Criticism of Sartre's novels frequently centered on the tension between the philosophical and political on one side, versus the novelistic and individual on the other.
Ronald Aronson describes the reaction of Albert Camus, still in Algeria and working on his own first novel, L’Étranger. At the time of the novel's release, Camus was a reviewer for an Algiers left-wing daily. Camus told a friend that he "thought a lot about the book" and it was "a very close part of [himself]." In his review, Camus wrote, "the play of the toughest and most lucid mind are at the same time both lavished and squandered." Camus felt that each of the book's chapters, taken by itself, "reaches a kind of perfection in bitterness and truth." However, he also felt that the descriptive and the philosophical aspects of the novel are not balanced, that they "don't add up to a work of art: the passage from one to the other is too rapid, too unmotivated, to evoke in the reader the deep conviction that makes the art of the novel." He likewise felt that Sartre had tipped the balance too far in depicting the repugnant features of mankind "instead of placing the reasons for his despair, at least to a certain degree, if not completely, on the elements of human greatness." Still, Camus's largely positive review led to a friendship between the two authors.

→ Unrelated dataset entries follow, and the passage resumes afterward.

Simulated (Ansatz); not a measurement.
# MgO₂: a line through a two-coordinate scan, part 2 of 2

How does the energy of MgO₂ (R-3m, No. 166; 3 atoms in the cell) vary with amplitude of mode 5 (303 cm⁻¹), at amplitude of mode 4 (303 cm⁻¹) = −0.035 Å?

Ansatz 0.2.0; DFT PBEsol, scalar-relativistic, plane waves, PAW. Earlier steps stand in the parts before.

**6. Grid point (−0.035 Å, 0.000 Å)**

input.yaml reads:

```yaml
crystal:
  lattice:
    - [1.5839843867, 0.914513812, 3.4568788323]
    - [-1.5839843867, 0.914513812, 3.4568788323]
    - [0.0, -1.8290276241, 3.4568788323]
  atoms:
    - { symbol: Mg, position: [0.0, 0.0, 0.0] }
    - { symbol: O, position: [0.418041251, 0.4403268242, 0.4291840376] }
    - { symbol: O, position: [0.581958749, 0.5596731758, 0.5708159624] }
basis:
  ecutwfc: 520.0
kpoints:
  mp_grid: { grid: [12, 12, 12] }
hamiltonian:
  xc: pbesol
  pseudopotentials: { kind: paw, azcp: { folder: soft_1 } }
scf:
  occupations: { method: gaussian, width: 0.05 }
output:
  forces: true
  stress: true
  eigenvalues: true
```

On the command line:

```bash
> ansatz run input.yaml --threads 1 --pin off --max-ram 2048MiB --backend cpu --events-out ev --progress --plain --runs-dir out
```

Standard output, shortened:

Philosopher G. J. Mattey flatly describes Nausea and others of Sartre's literary works as "practically philosophical treatises in literary form."
In distinction both from Camus's feeling that Nausea is an uneasy marriage of novel and philosophy and also from Mattey's belief that it is a philosophy text, the philosopher William Barrett, in his book Irrational Man, expresses an opposite judgment. He writes that Nausea "may well be Sartre's best book for the very reason that in it the intellectual and the creative artist come closest to being conjoined." Barrett says that, in other literary works and in his literary criticism, Sartre feels the pull of ideas too strongly to respond to poetry, "which is precisely that form of human expression in which the poet—and the reader who would enter the poet's world—must let Being be, to use Heidegger's phrase, and not attempt to coerce it by the will to action or the will to intellectualization."
The poet Hayden Carruth agrees with Barrett, whom he quotes, about Nausea. He writes firmly that Sartre, "is not content, like some philosophers, to write fable, allegory, or a philosophical tale in the manner of Candide; he is content only with a proper work of art that is at the same time a synthesis of philosophical specifications."
Barrett feels that Sartre as a writer is best when "the idea itself is able to generate artistic passion and life."